Mopping and Scrubbing Dirty Data

Data-driven decision making (D3M) appears to be the new "buzz phrase" for this century – the age of information. Teachers and administrators are engaging in data-centered dialogue in grade-level meetings, lounges, hallways, and classrooms as they "brainstorm" toward closing the gap in student achievement. Such discussion among professional educators has dramatically increased since the enactment of the No Child Left Behind Act of 2001. As a result of this Act, the teaching community is establishing data repositories to analyze information to improve teaching and learning within the school environment. Business organizations specializing in data collection, analysis, and technology reporting are rapidly emerging in large numbers to assist schools as they struggle to meet state, federal, and local requirements. Similarly, many software vendors now serve the education market through their development of disaggregation products to help schools meet their goals and close the gap in student achievement via D3M.

Data Repository

Data collection within schools toward the improvement of teaching and learning is not a new practice. Schools have been collecting, analyzing and reporting data manually to local, state, and federal agencies for many years. Over time, technically skilled employees began to develop electronic spreadsheets and databases to meet the increasing demand for data. However, as this demand continues to grow, increasingly greater sophistication in data analysis, necessitating highly qualified database personnel and systems, is also expected on an ongoing basis. No longer is large-scale data analysis conducted with "flat" database software such as Excel, File Maker Pro, or similar computer spreadsheet programs. Robust "relational" database systems, such as Microsoft SQL or Oracle engines, are now used to manipulate such data.

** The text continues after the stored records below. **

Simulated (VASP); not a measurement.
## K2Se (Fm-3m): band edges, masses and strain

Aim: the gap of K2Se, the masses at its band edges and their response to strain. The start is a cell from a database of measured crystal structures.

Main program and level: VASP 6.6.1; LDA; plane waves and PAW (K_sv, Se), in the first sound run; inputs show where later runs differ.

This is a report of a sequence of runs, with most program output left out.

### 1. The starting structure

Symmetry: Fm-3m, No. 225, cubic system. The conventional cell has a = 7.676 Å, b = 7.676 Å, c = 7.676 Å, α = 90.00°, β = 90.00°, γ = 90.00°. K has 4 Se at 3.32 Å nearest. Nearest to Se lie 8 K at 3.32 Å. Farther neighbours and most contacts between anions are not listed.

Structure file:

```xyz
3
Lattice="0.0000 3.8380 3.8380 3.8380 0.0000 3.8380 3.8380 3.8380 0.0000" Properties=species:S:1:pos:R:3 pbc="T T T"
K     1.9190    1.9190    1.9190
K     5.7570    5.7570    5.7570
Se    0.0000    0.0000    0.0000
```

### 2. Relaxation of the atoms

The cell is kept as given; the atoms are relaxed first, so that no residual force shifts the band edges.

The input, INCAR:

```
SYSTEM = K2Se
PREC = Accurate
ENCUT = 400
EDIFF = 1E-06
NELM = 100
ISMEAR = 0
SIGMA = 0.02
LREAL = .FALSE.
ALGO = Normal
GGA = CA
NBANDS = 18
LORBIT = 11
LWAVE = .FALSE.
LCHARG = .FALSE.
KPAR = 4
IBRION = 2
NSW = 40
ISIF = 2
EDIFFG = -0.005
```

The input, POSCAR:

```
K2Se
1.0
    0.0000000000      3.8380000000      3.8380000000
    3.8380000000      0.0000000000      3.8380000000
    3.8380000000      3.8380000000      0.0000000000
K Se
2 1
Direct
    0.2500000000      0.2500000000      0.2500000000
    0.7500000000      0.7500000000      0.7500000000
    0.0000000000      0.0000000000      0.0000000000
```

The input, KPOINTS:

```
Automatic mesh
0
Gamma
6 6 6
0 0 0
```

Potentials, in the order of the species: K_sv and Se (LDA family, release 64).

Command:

After immeasurable hours have been invested in the manual "crunching" of numbers, new technologies have minimized the burden of educational reporting. Technology has assumed the role of managing data, freeing teachers and administrators to focus on making decisions drawn from the data. The influx of Relational-Database Management Systems (RDMSs), Data Warehousing (DW) strategies, and procedures based upon the School Interoperability Framework (SIF) repository model is generating a knowledge base, or pool of data-analysis experts, that is significantly influencing the decision making of school administrators as they review the multiple measures now available to them. However, before any decision can be made with regard to developing or purchasing a RDMS, incorporating a DW strategy, or even considering basing an important decision on a SIF repository model, schools and school districts must have procedures in place for ensuring quality data.

Mopping and Scrubbing

To ensure data quality, two processes must be in place: the mop and the scrub. Mapping or mopping data is the process of locating or identifying where and how data are stored throughout the respective organization. This procedure provides database personnel with the information required to develop a data plan surrounding organizational needs, wants, costs, and desired outcomes.

Data collection and input are important steps in the data-analysis process toward successful D3M. Data collection begins with data mapping, and data mapping equates to surveying needs as well as the areas where data are located. Data can be found in unexpected places, such as boxes in a storage area; desk drawers or cupboards within a classroom; a file cabinet belonging to a principal; the files of a secretary; or stored on floppy disks, computer hard drives, CD-ROMs, recording tapes, notebooks or sticky pads, grade books, and notes places within teacher handbooks. Because of the various potential locations and conditions of data, once resurrected from their hidden places, a concoction of data-quality issues must often be resolved before analysis can even hope to begin. The best way to resolve these anomalies is to scrub the data.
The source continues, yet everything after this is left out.